Violinist, Liana, Gourdjia, to star at Bantry fest

Liana Gourdjia has fond memories of her first encounter with Menahem Pressler, founder of the famous Beaux Arts Trio.

Violinist, Liana, Gourdjia, to star at Bantry fest

“In one hour,” says the Russian violinist, “I had learned more about the world of Schumann and how one can express it with such limited means as fingers than one can ever imagine.”

Next week, Gourdjia and her regular chamber music partners, cellist Marc Coppey, and pianist Peter Laul, will play at the West Cork Chamber Music Festival.

After Bantry, the trio will be back in Paris, recording their debut CD of Shostakovich trios.

Such is the life of a violinist who has been immersed in music from a very young age. “Since I can remember, there were sounds of violin and piano at home and in the home of my grandmother,” she says.

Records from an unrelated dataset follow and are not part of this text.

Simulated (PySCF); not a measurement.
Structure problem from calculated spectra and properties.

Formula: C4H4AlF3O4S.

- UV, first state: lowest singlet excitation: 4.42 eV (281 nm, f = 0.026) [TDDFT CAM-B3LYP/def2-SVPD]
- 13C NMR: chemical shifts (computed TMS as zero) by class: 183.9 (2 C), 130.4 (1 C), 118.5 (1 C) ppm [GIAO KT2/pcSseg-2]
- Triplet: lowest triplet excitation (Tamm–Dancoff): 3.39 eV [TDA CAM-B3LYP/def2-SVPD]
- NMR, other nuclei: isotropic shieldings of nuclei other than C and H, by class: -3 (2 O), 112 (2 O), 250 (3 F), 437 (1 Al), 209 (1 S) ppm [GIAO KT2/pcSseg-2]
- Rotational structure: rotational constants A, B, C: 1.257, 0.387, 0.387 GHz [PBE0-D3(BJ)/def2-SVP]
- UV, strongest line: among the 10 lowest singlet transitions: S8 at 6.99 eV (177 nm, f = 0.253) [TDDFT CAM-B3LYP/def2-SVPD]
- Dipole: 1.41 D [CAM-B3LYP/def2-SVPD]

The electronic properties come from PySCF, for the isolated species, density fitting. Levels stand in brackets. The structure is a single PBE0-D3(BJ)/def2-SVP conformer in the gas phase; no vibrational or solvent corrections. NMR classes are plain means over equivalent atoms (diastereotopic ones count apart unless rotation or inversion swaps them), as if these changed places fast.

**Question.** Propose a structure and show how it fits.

Her mother was much in demand nationally as an accompanist and, by the age of six, Gourdjia was able to sing the themes of all the concerti that she heard when mother was accompanying her sister.

Gourdjia successfully auditioned, aged six, for the Central Music School in Moscow, having played Paganini Variations, a character piece and a compulsory étude. Her professor, Iryna Bochkova, never mentioned the word technique. “She only wanted to find new musical paths.”

It’s an education that has stood Gourdjia in good stead, but it took a lot of dedication. Her school day lasted up to seven hours of classes and included intense music study — solfege, history, harmony, rhythm, choir, and orchestra.

On completing her studies at the Central Music School she moved to the Cleveland Institute of Music in Ohio, where her chamber music idol was Peter Salaff, a founder member of the illustrious Cleveland Quartet, and its second violin for all 26 years of the quartet’s existence.

Before going to America, however, she had, from the age of eight, been touring, playing concerts not just in Russia but in western Europe also. Gourdjia remembers being about 11 when somebody told her that Wieniawski’s Concerto No 2 was difficult. This was news to her — she had simply been playing it without even thinking of its challenges. She also tells of her amazement at seeing 55 pairs of shoes in a shop in Paris —something unimaginable in Russia at that time (1989).

Like many Russians of the era, a pair of jeans brought back from the West were a prized possession. Her mother had got them in Genoa where she had been accompanying laureates of the Paganini competition.

Gourdjia is loud in her praise of her teachers in both Russia and the US. At her graduation in Cleveland she met another major influence, Jaime Laredo, a professor at Indiana University Jacobs School of Music.

He restored her ability to feel the joy while sharing the music. “When I entered his presence I was in a sanctuary where all breathe music,” she remembers.

Since leaving Russia, Gourdjia has moved home about every two years. She is now based in France, “to be with the man of my life, with whom I have a chance to share music and love for life together”.

Liana Gourdjia plays at West Cork Chamber Music Festival in Bantry, which runs from tomorrow to July 4.